MENTAL HEALTH AND WELL-BEING OF OUR STUDENTS
Public focus on the issue of mental health and well-being of students has been on the rise. Many educators are concerned about the growing problem of anxiety, depression, and students struggling with suicidal thoughts. In one recent mental health survey, almost four in five teachers (78 percent) have seen their students struggling with mental health problems or issues in the past year. We already know that many students from elementary to high school levels experience stress at school. The question we should all be asking is “Why?” Knowing what is causing our students’ stress at school is the first step toward helping them overcome it. If we can figure out how to help our students better manage stressors, this will allow them to perform at their fullest potential in a healthier manner.

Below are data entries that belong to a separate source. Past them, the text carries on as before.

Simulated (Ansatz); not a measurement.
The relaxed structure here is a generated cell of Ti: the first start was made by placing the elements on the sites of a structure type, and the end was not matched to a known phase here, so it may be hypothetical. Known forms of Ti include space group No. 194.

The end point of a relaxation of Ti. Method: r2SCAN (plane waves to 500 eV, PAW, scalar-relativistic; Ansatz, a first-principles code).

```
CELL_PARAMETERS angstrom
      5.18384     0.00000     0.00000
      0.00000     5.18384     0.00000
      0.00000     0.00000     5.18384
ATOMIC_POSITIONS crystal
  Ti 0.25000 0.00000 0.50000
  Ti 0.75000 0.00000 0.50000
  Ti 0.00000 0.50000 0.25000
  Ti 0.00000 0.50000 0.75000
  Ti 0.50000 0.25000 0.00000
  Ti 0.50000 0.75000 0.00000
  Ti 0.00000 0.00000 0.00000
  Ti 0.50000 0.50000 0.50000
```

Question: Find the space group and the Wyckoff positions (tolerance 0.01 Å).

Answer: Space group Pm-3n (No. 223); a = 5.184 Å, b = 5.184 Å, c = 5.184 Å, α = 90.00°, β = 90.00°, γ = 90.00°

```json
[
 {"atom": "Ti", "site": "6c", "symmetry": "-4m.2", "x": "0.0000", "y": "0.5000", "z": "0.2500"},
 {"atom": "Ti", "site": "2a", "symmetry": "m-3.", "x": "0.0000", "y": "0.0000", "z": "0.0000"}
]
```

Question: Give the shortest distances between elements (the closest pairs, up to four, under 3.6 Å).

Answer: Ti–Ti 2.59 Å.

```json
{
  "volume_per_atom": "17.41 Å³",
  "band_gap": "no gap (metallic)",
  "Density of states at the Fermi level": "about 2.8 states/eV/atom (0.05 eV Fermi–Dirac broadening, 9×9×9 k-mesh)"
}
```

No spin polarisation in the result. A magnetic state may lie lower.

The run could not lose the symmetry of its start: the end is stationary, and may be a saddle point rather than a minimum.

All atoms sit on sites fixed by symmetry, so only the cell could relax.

In an effort to gather input from our school community for our Local Control Accountability Plan, we surveyed students, staff, parents, and community members, utilizing our new “Thoughtexchange” engagement platform. We were interested to find out what our stakeholders considered to be the priorities and desired focus of our work as we continue to support all students. Of the 10,000 survey participants, over 1,200 of the respondents were PUSD high school students. As staff and I reviewed some of the top comments shared by our students, we discovered that indeed, our students are experiencing stress and the mental health and well-being of our students is of increasing concern.
Some of the comments shared by our students include:
“Students need more sleep. Many people are staying up past 12 o’clock working on homework or studying for tests and they need at least 8 hours.”
“Focus more on students’ mental health. Many students are struggling with stress and sleep deprivation and just telling students to ‘remember to get sleep’ doesn’t work.”
“Make sure that students aren’t overloaded. Students have other activities [other] than school to focus on.”
“Help reduce stress in students. Stress is harming students mentally, and for some, even physically. Reducing stress would improve everyone’s health.”
The survey responses from our own students show that in a high-achieving school district like ours, where success is the norm and expectation, students are feeling pretty overwhelmed by the pressures of homework, tests, getting top grades, balancing extracurricular activities and studying, getting into college, and managing their social lives both in person and online. Not to mention our students who might experience a significant life change or crisis in their home lives, such as a major move or new environment, death in the family, or divorce, which causes even higher spikes in stress levels.
Katie Wu, Westview English teacher and San Diego County Teacher of the Year, recently gave a keynote address at our District Recognition Dinner. She grew up as an English learner, in a poverty-stricken, first-generation immigrant family. Yet, she recalled, how none of her teachers or administrators knew about all of the stressful situations she was experiencing at home, including not having enough food to eat or clothes to wear. Now, in her role as PUSD’s Youth in Transition coordinator, she meets with families in our district living in hotels, renting a room from another family, or living in their car. Yes, PUSD serves over 160 homeless students, and you can bet being homeless affects a student’s ability to learn!
As educators, when is the last time we considered whether our students are getting enough sleep, whether they might be hungry, whether they have a strong support system, whether they need additional mental health resources, or whether something might be going on at home that is affecting their performance at school? As parents, when is the last time we asked our child – not about their test score or grade in a class – but about how they’re actually doing and what might be stressing them out in their lives?
We should be helping young people develop self-awareness and coping skills as well as organization, prioritization, and time management skills, which are all essential skills for their adult lives. We need to care about the whole child. Our goal should not be solely focused on creating students who can succeed academically, only to struggle mentally or emotionally as adults. I am encouraged to see the increasing work in our district and schools with addressing student stress, including through counselors and school-sanctioned stress relief events during finals and A.P. tests. And at the district level, a committee is currently tackling the topic of meaningful homework, not just busywork.
We still have a lot of work to do in addressing student wellness, but we will continue to seek resources and ways to address this growing concern with our students. But in the meantime, let’s all recognize that student stress is a very real and multi-faceted problem, and we must work together to help reduce it.